4. It incorrectly positions nonprofits as the sole responsible party.
Outcomes measurement is well-suited for certain issues (e.g., employment), as noted above. When it is applied to issues and organizations for which it is not well suited (hunger, disaster response, volunteering, mental health, anti-racist action…) it implies and further embeds a false culpability of nonprofits as the organizations/sector responsible to single-handedly solve society’s injustices. Example: expecting a food bank to prove reduced rates of food insecurity focuses attention (and budget) on an ill-advised M&E effort, rather than focusing attention (and budget) on turning the tide on the systemic problems causing food insecurity, like legal but harmfully low wages.
5. It’s disconnected from the real-deal social sector data used daily.

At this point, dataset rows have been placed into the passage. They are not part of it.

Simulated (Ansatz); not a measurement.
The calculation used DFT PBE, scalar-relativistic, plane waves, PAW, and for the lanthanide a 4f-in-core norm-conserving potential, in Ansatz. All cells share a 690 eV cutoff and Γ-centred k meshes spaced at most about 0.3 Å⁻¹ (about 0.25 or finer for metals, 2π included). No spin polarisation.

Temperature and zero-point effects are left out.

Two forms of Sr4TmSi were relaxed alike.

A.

The nonprofit sector is full of data, insights, reports, and the like. Check out the (outdated, but I still find interesting) Common Results Catalog showing, from the nonprofit sector’s perspective the range of information collected. It’s time to shift from continual, negative critique to more acceptance. Social sector data discussions are so frequently framed to begin with what's wrong. Increasing how often we begin with positive acceptance of currently available nonprofit/social sector data focuses us on how we can more intentionally use what information we have now. Here are some common, current examples: people served, clients represented, job placements, and dollars of aid awarded. If we say we center communities, that centering must include how communities would define top-quality measurement for themselves. Further, "communities" are not a monolith, so it requires flexibility to accept that definitions will vary.
In Conclusion
Outcomes measurement has its uses, but that’s another article. The nonprofit sector is flush with professionals dedicating their careers to abate heavy and complicated societal issues. When someone implies these professionals aren’t focused on outcomes because they don’t have outcomes data, pause. Was the person implying the sector’s negative intent (that they are not focused enough on the mission) a privileged, white-collar, man? Before joining the critique, turn your attention to the speaker’s incentive for saying such a ridiculous thing. Of course the vast majority of nonprofit teams strive for their work to achieve the bigger vision... dare I say, the outcome. Demanding proof and accepting outcomes data as the only acceptable form of proof sprouts from the same roots as the rampant inequities in our society. It’s time we agree on a new norm that takes outcomes data off a pedestal. Good measurement is that which doesn't cause harm and has a purpose that serves the people. As the saying goes: There is much to be done. And undone.